90 minutes of music, with contributions from Pitbull, Snoop Dogg and Stevie Wonder, makes me think that this a hodgepodge even before I hear it. Trace is best known for the ballad You’re Gonna Miss This, and also being quite mean to women, and also winning the All-Star Celebrity Apprentice.
His new, exhausting album begins with Where I Am Today, a Peach Pickers track that’s one of their thinkers, as Trace sings of ‘sacred ground’, ‘a goodnight kiss’ and ‘staring at the sunsets a little longer’. Luke Bryan or Blake Shelton probably had this, and many of the album’s tracks, on hold. Trace is in their vein, a country boy singing about life.
Similarly, Barry Dean and Brothers Osborne wrote The Way I Wanna Go, which mature performer Trace picked off the shelf. I would love to hear TJ duet with Trace, as their voices complement each other well. The brothers also wrote the fun Big from Trace’s 2020 EP Ain’t That Kind of Cowboy, which at six songs was too short. Here, the album is too long, and it’s a shame that there are eleven tracks after The Way I Wanna Go, which would make a closer for a tight collection. Perhaps you can Choose Your Own Trace Adkins Adventure if you cherrypick your favourites.

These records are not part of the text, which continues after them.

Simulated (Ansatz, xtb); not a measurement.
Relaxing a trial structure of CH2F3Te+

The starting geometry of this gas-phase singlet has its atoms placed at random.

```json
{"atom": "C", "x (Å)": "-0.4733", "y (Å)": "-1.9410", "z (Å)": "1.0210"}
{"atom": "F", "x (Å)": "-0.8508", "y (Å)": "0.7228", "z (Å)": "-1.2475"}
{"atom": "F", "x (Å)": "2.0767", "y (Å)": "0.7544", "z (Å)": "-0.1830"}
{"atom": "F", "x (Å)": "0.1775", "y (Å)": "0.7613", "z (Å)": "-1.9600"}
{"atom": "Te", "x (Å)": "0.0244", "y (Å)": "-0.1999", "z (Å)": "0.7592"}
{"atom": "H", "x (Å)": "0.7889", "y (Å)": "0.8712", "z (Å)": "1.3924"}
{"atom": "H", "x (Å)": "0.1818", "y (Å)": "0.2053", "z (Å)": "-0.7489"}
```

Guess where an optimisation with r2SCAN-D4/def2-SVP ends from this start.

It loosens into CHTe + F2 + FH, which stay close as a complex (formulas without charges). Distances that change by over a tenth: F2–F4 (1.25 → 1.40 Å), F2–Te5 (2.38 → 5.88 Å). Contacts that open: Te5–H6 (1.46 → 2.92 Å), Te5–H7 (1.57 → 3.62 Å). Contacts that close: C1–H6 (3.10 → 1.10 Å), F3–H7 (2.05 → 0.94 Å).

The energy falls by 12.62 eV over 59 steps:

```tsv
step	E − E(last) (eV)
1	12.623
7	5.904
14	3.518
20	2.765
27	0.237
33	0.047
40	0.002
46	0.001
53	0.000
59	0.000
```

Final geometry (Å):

Country signifiers are plentiful on the ploddy rocker Cowboy Boots and Jeans. Jon Nite, Michael Hardy, Zach Crowell and Hunter Phelps churn out songs every day that namecheck Carolina and California like Somewhere In America, which Trace sings admirably. The Randy Montana co-write Jesus Was a Hippie is a meaningful conversation in a bar that Trace sells really well. Trace himself co-wrote It All Adds Up To Us, where ‘two soft hands and two that are rough’ are compared to other things which make a perfect pair.
There’s a lot of great imagery on Careful Girl, the kind of song the radio doesn’t play in 2021 but which has the hook ‘you’re gonna wind up in a song’. Empty Chair sounds like a classic and will appeal to men who have watched Trace at a US Overseas show. There’s plenty of pathos on You’re Mine, an old-fashioned country melody with a fine vocal performance and a lyric about letting the past be the past, and I Should Let You Go, which sounds like a Garth showstopper.
Love and stuff is also represented on the album by Heartbreak Song, where Trace keeps turning the dial to find a song ‘to share my pain’; Finding My Groove, a middle of the dirt road ballad with soft acoustic guitar and a rhyme ‘needle on vinyl/rescue-me revival’; Live It Lonely (‘if I lost my one and only’); Cowboy Up, a neat song where Trace pinches himself at how lucky he is to have his belle; and Honey Child (‘I’m gonna love you old school’), which uses the backing vocalists expertly.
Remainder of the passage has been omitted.